Re: Coordinate Systems Proposals

Steve Emmerson (steve@unidata.ucar.edu)
Fri, 11 Jul 97 13:45:29 -0600

Greetings,

    I've been following this conversation on coordinate systems for
some time now, partly because it's my job and partly because it's
interesting.  Recently, I've been learning about a new data-model called
the "field" data-model (FDM).  I think it provides a useful framework
for understanding the situation and -- with your indulgence -- I'd like
to use it to present an analysis and to propose a solution.

    In a nutshell, the FDM comprises three coordinate systems, the
transformations between them, and the same dependent variable in all
three systems.  The coordinate systems have the following names:

    MANIFOLD
    BASE
    WORLD

We are already familiar with the manifold coordinate system of a
variable: it is nothing more than the variable's netCDF dimensions in
the absence of any "coordinate" variables.  For example, the variable
"var" in the following

    dimensions:
	i = 5;
	j = 6;

    variables:
	float var(i,j);

is defined in the 2-D manifold coordinate system (i,j).

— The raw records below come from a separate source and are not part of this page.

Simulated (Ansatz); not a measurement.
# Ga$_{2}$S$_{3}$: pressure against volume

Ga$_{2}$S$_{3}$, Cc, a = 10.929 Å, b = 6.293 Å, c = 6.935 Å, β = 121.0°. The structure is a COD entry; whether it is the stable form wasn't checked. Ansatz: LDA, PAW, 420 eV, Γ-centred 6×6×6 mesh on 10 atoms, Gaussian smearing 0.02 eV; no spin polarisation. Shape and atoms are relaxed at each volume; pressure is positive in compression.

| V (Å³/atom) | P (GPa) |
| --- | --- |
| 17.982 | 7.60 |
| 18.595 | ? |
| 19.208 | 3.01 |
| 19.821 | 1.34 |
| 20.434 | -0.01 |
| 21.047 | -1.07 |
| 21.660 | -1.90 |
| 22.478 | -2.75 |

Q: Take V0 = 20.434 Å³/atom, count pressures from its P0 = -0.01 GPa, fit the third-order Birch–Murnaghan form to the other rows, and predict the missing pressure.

    The base coordinate system, on the other hand, is the coordinate
system in which we normally think of the variable.  For example, the
variable "var" above could actually be surface temperature on the
Earth, in which case the ""i and "j" MANIFOLD coordinates should
undoubtably map to latitude and longitude BASE coordinates.  Currently,
the netCDF model handles this via "coordinate variables", e.g.

    dimensions:
	lat = 5;
	lon = 6;

    variables:
	float temp(lat,lon);
	float lat(lat);
	float lon(lon);

In the above, the "lat" and "lon" dimensions comprise the "temp"
variable's manifold coordinate system.  The "lat" and "lon" variables,
on the other hand, comprise the variable's base coordinate system.  For
manifold and base coordinate system that are representable in this way,
this convention allows us to easily convert between the two coordinate
systems.

    The problem is that not all useful manifold and base coordinate
systems are representable by this convention.  For one thing, a
variable's base coordinates might not be on the regular (i.e. Cartesian
product) grid implied by this convention.  For another, it is difficult
to represent a variable whose manifold coordinate system has fewer
dimensions than its base coordinate system.  As an example of the later
situation, think of the temperature along a spiral of wire, one end of
which is hot and the other cold.  The manifold coordinate system for
this is one-dimensional: it is the position along the wire from one end.
The base coordinate system, on the other hand, is three dimensional
(one possibility would be a cylindrical coordinate system).  There is
currently no "official" way for the netCDF model to handle these more
complicated situations ("official" in this sense means "in the netCDF
User's Guide" :-).

    Thus, we need a convention for representing the transformation
between a variable's manifold coordinates and the variable's base
coordinates that goes beyond the capabilities of netCDF coordinate
variables.  Ideally, such a convention

    1.  Should be easily understandable.

    2.  Shouldn't break existing applications, i.e. it should be
        possible to operate applications that are unaware of the
        convention -- though the operation might not have all the
        capability of an "aware" application.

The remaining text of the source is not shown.